Does free speech extend to everyone, even those whose views we find extremely offensive. Mick Temple argues that it applies especially to them.

On Tuesday my newspaper – the impeccably politically correct Independent – ran a front page picture of protesting students outside the Oxford Union attempting to stop David Irving and Nick Griffin from speaking. Its front page headline screamed THE UPRISING AGAINST FASCISM.

On only a very few occasions have I been tempted to write to a newspaper - I’ve always considered it to be the preserve of those with a political axe to grind (or of course, the green ink brigade). But I was very close to writing a letter condemning the sub-editor (and of course editor) who sanctioned such a ridiculous headline.

The headline should have read FASCISTS TRY TO PREVENT FREE SPEECH.

The irony of a debate on ‘free speech’ being targeted by protestors who threatened the organisers with physical violence – ‘Kill Tryl’ they chanted outside – was commented on by some of those reporting the event.

But of course, the protestors themselves who declared, ‘yes, I believe everyone should have the right to express their opinions, but not those opinions, because they’re abhorrent and I don’t like them’ – seemed totally unaware of the illogicality of their stance.

If you believe in free speech, it has to be for everyone, even those whose opinions you detest. The BNP is a lawful (if awful) political party which, whether we like it or not, represents the views of many people.

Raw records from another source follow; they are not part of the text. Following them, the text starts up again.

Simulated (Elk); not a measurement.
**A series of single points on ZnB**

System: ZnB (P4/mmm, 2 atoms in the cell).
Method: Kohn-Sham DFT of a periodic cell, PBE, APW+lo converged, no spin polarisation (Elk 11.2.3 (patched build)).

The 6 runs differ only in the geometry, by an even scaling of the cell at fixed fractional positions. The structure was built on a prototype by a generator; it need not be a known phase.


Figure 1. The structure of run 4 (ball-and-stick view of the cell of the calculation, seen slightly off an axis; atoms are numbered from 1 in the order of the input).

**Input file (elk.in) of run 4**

David Irving is a widely discredited historian who served a prison sentence for the most ridiculous crime imaginable – Holocaust denial. For perhaps a few decades of post-war reconstruction such a crime might have served a purpose in helping to rehabilitate Germany into the human race – but any crime which involves imprisoning someone for denying an historical event belongs through the looking glass.

I could deny, like some Germans still do, that England won the World Cup in 1966 –if I did I’d be branded a fool, but no government would be mad enough to try and lock me up.

A right to free speech (which by the way we don’t have in this country) does not, of course mean the right to shout ‘fire’ in a crowded theatre when there is no fire. But we already have laws in place against, for example, incitement to racial hatred – I’m not happy with the way these laws have been interpreted, but they exist to prevent Griffin and his goons over goose-stepping the mark (at least in public).

We must allow all views into the ‘public sphere’ no matter how reprehensible we find them. Otherwise, they fester underneath the surface of society and explode in violence and hatred.

I can’t be hurt by the words of people I disagree with. If one day I ever have to fight physically against fascism I hope I have the courage to do so – and that applies to whichever direction the fascists are coming from.

What are the limits of Free Speech – if any?